So, the other night, I posted this Tumblr meme to my Facebook page:
I both like and dislike it. I like it because it uses superheroes many, if not most, people are familiar with as examples of struggle and perseverance. This is something Geek-minded folks, who may not find more common inspirational memes accessible, can relate to. I dislike it because I dislike inspirational memes in general. At their best, they reduce significant struggles to simplistic terms. At their worst, they become “inspiration porn,” a nasty internet phenomenon that hurts all people with disabilities, whether physical or mental. Bearing this in mind, when I shared the meme, I said I couldn’t decide whether I liked it or whether it made me want to shove my fist through a wall. Soon after posting, I went to bed.
When I checked Facebook the next day, a couple of my friends (with one exception all women with a variety of chronic illnesses) had commented. Nothing major, but the general consensus was “Fist through wall.” Several mentioned that the characters were fictional (IMO, not a stumbling block to taking inspiration from them), or that at least two are fabulously wealthy–a reality which, if it doesn’t solve problems, does, in fact, make them infinitely easier to bear. One friend noted that the list doesn’t include any woman superheroes, which made her think that it was geared toward “TEH MENZ.”
Oh, my. Haven’t we learned by now the danger of pointing our sexism and misogyny in Geek culture? Apparently not. Not long after my friend posted this last comment, this happened:
A male friend came onto the scene. I think it’s relevant to point out that he isn’t a close friend; he’s someone I picked up from one game or another and kept after I stopped playing because I genuinely like him. But I don’t know him beyond Facebook, and he doesn’t know me. On the other hand, I’ve been extremely close to the women involved for years.
So this male friend starts off with how he thinks people on the Internet just take things “way too seriously” sometimes, and the meme was meant to be a positive message against suicide, and that’s all. And then he goes on about every character mentioned, and how the creator probably picked ones that resonated with him, and how comic book characters have always been sources of inspiration and on and on AND ON FOR ALMOST 1000 WORDS.

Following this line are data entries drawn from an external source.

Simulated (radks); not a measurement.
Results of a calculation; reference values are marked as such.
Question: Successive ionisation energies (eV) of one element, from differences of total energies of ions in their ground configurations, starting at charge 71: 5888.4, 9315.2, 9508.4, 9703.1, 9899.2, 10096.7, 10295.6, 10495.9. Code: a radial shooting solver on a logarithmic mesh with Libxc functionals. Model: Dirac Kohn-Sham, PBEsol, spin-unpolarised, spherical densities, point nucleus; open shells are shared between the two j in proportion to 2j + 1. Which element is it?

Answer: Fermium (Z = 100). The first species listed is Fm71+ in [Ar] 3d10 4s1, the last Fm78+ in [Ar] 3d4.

One of the original woman commenters, who wrote her B.A. thesis on censorship in comic books, replied with a refutation of some of the things the man said and pointed out that the meme addresses movie versions of the characters rather than the comic book versions, which made his examples inapplicable. He replied by saying she was still “missing the point” in that we were “nitpicking whether these heroes were good enough to convey the message.” And on for another 1000 words or so, describing various iterations of the characters in Golden and Silver Age comics.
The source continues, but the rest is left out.